According to the white paper, released Tuesday, most smartphone-generated economic growth is expected to come from outside the telecommunications industry--for example, retailing and service businesses. The direct impact from selling the devices, communication services and other related businesses is expected to reach about 3.7 trillion yen.
The Internal Affairs and Communications Ministry also analysed the economic backdrop of the domestic information and communications industry, which includes electronic appliance makers, and its delayed response to the growing smartphone market.
According to the analysis, Japanese makers manufactured various products in small quantities. However, South Korean tech giant Samsung, for example, focused on the global market during product development and therefore manufactured its products in large quantities, resulting in different product appeals and price competitiveness.
The white paper also said the domestic information and communications industry still hovers around 15th in world rankings for international competitiveness and other economic barometers, indicating the industry remains in a "stagnant trend".
Although Japan is a leader in terms of communication network infrastructure, such as optical fiber, the technology has yet to be widely used in the public sector and private firms--a major reason for stagnation, according to the white paper.

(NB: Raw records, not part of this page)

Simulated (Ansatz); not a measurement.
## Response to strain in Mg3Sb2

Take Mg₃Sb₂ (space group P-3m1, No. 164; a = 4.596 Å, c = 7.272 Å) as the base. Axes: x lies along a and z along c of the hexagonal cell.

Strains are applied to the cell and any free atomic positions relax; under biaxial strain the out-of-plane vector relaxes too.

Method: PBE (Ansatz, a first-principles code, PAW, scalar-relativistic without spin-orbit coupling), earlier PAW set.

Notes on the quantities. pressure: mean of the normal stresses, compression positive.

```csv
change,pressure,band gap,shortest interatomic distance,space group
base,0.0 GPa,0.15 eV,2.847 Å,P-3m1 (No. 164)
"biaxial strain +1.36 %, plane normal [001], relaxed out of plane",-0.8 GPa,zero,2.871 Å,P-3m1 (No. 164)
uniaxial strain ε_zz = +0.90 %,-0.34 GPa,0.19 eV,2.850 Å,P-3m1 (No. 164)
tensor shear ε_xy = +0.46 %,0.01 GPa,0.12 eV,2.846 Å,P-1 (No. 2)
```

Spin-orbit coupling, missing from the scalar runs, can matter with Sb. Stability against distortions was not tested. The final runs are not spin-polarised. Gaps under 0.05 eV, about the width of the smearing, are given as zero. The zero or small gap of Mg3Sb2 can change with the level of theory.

Affiliates, including electronics companies suffering from declining exports, also fell in the rankings, which has caused the industry to become "domestic demand oriented," the ministry said.
"Information technology is our economic growth engine as we work on issues related to reconstruction from last year's disaster," communications minister Tatsuo Kawabata said after a Cabinet meeting Tuesday. "Manufacturers have to work toward developing their businesses with an eye on the global market."